My website provides Japanese literature, especially manga, and thanks to utf-8 the database is fluent in Japanese and many other languages. Website owners all over the world have adopted the utf8 standard. So if your database relies on utf-8 and you are planning to move away to another server or webhost you have to secure your database and make backups. If this happens MySql comes with a big surprise! MySQL 5.27+ has the tendency to convert international characters to ghibberish when you use
mysqldump -uDBUSER -pDBPASS DATABASE > database.sql
When you use this command chances are high that all international characters like German Umlaute, Traditional Chinese or Furigana are incorrectly encoded. Your blog entries and forum posts become unreadable! This tutorial shows a way to prevent double encoding and makes databse backup with MySql childsplay. You won’t lose your precious utf8 sets!
All you need is PhpMyAdmin (if not avaible, ssh will do the trick). Let’s begin with a problem explanation. Because losing data is bad, but not knowing why it happend and how to prevent it from happening again is even worse.
1. The MySQL Bug
It starts with the mysqldump command (MySQL bug report #28969) which seems to have a weird bug …
If your database tables are encoded in utf8 and one asks mysql to dump (export) the database in utf8 what occurs is double encoding!
e.g. If you enforce utf-8 output with
mysqldump -uUSER -pPASS –default-character-set=utf8 DATABASE > database.sql
the character “ë”, that is represented in utf8 with the bytes C3 AB, is double encoded into C3 83 C2 AB and ë becomes Ã!!

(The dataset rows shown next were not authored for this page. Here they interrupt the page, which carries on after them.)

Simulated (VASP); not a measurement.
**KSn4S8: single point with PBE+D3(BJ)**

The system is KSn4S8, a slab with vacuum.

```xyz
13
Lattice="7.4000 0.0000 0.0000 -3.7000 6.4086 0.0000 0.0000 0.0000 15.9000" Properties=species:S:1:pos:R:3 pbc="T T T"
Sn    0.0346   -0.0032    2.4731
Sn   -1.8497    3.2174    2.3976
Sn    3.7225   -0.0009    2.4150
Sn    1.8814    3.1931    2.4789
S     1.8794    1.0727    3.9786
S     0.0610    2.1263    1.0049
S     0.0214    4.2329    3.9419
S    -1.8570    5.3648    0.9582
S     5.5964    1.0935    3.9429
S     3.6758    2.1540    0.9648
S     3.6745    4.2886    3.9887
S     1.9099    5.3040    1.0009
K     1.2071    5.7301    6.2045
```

So your “Account manager België” becomes “Account manager België”.
Very frustrating!
2. SOLUTION
To prevent double encoding from destryong your database this workaround has proven very effective: Simply dump the utf-8 database in latin1. latin1 lets MySqlDump export the whole utf-8 database as raw, providing you with the ORIGINAL utf-8 database!. If you use PhpMyAdmin simply export the utf-8 database as latin1. If you have only ssh, type the following command:
mysqldump DATABASE -uDBUSER -pDBPASS –default-character-set=latin1 -r database.sql
The next step is to open the fake latin1 database and to manually correct the database coding by replacing this line somewhere at the beginning:
Replace this line
/*!40101 SET NAMES latin1 */;
with the correct line:
/*!40101 SET NAMES utf8 */;
I use Notepad++ to edit databases, because it can handle large databases and parses much faster than the original windows notepad. You can download this freeware here.
3. Restore the database
If you use PhpMyAdmin simply import the fixed database.sql file using the import tool. If you have ssh enter the following command:
mysql -uDBUSER -pDBPASS NEWDATABASE < database.sql
Note: database.sql is the backup file, which will be imported into NEWDATABASE. DBUSER and DBPASS belong to NEWDATABASE.
Update:
Upon further research, the real solution seems to be to add the following in the /etc/mysql/my.cnf file:
[client]
default-character-set=utf8
…
[mysqld]
default-character-set=utf8
default-collation = utf8_general_ci
…
and execute a
# /etc/init.d/mysql restart
afterwards.
Restart a mysql client instance and then check these variables:
mysql> SHOW VARIABLES LIKE ‘character_set%’;
+————————–+—————————-+
| Variable_name | Value |
+————————–+—————————-+
| character_set_client | utf8 |
| character_set_connection | utf8 |
| character_set_database | utf8 |
| character_set_filesystem | binary |
| character_set_results | utf8 |
| character_set_server | utf8 |
| character_set_system | utf8 |
| character_sets_dir | /usr/share/mysql/charsets/ |
+————————–+—————————-+
8 rows in set (0.00 sec)
All is utf-8 now and a mysqldump command now seems to spit out proper utf-8 (without the dirty trick of specifying –default-character-set=latin1).
Before the addition of the utf-8 lines in the my.cnf file, the results of above query was:
mysql> SHOW VARIABLES LIKE ‘character_set%’;
+————————–+—————————-+
| Variable_name | Value |
+————————–+—————————-+
| character_set_client | latin1 |
| character_set_connection | latin1 |
| character_set_database | utf8 |
| character_set_filesystem | binary |
| character_set_results | latin1 |
| character_set_server | latin1 |
| character_set_system | utf8 |
| character_sets_dir | /usr/share/mysql/charsets/ |
+————————–+—————————-+
8 rows in set (0.00 sec)
Note: Some php and ruby scripts can be configurated to encode in utf8. If you see this option you should definitely activate this line:
encoding:utf8
After all the hard work a man needs enjoyment:

I hope this will help you to keep your data safe!
silv





February 21st, 2009 at 3:20 AM
I want more enjoyment, that’s not enough
February 21st, 2009 at 3:23 AM
To be more specific on the mysql version, its 5.0.27+
We havent heard about this in 5.1.x versions.
So the latest 5.1.x can be considered safe, unless proven.